Panditji’s instrument, on the other hand, has a different face in every culture and on every continent, from the dulcimer in America to the 45-string version in China, all producing various beautiful melodies similar to a harp or harpsichord.
He told an audience during a workshop last week at Mumbai’s National Centre for the Performing Arts that the Iranians still claim the first manifestation of the santoor came from ancient Persia, but according to India’s resident expert, the true 100-string santoor calls only the valleys of Kashmir home. After all, the word santoor comes from the ancient Sanskrit name shata tantri veena, meaning an instrument with 100 strings.
Kashmir is also where Sharma learnt to play the instrument, a place ‘‘so inspired by nature and beauty that it’s exactly the right place for a musician to be’’.

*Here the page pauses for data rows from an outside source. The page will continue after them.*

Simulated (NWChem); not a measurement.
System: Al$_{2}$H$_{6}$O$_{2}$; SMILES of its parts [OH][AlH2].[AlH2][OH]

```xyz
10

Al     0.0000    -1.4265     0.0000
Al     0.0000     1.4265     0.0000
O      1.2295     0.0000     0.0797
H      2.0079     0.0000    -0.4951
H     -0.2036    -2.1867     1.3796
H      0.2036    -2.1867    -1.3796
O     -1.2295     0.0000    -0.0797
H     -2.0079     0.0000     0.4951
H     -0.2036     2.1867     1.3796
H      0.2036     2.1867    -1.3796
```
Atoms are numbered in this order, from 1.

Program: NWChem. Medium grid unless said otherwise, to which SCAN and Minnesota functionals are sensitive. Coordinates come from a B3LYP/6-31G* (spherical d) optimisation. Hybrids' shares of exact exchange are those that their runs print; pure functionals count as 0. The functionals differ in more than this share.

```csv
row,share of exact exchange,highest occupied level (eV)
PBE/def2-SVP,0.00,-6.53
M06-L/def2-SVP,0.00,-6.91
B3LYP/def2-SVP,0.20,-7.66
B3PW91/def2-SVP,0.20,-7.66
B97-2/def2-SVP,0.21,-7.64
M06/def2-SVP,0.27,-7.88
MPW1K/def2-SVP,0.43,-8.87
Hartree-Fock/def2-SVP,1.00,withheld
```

But with just a 30-minute lesson on the fly with Panditji, in the middle of Mumbai no less, how could I possibly begin to understand the nuances of something so completely mired in its own rich history? Once I get past Panditji’s uncanny ability to put my nerves at ease, I realise I have no relationship whatsoever with this instrument, and I feel unworthy of even touching it.
I’m also in the company of photographer Paroma Mukherjee, herself a talented musician who can conjure any song, sans sheet music, when the feeling strikes. This student of Western music, who can’t play without something to read, needless to say, feels a bit out of place in a musical culture where the ability to improvise is a worshipped commodity.
So to begin, perhaps, a futile exercise, we walk into the music room on Zig Zag Road, with plush silk carpets on the floor and various photographs of father and son Rahul playing together on the walls.
Sharma unfurls his personal santoor from its case, one that has been modified by the Pandit to have 93 strings instead of the usual 100.
He gives me the two wooden mallets made of walnut the instruments to play the santoor which, when held in different ways, produce different sounds as you strike the strings. ‘‘First you have to strike, get familiar with the strings,’’ Sharma tells me, and I take one in each hand to play my first-ever santoor note.
If I were to commit myself to dedicated discipleship, Panditji says it would take me at least a year just to get familiar with striking. I’d also have to learn the Indian system of musical notation that can reside only in one’s memory, eventually facilitating the ability to improvise.
But I’m getting ahead of myself. After Panditji’s demonstration, I strike the right side of the instrument the major side from the lower D note to the higher octave D, and back down again. It’s all repetition—I’d have to do it thousands of times to execute a flawless gesture without inadvertently striking other strings.
There’s no time to even get near the left side of the instrument, which produces minor notes, let alone get into the hundreds of musical phrases or ragas that santoor players use as the basis of improvisation.
I do come away, though, feeling invigorated by music again. Producing music yourself is worlds away from listening to it on your iPod. I might even go out and buy myself a santoor.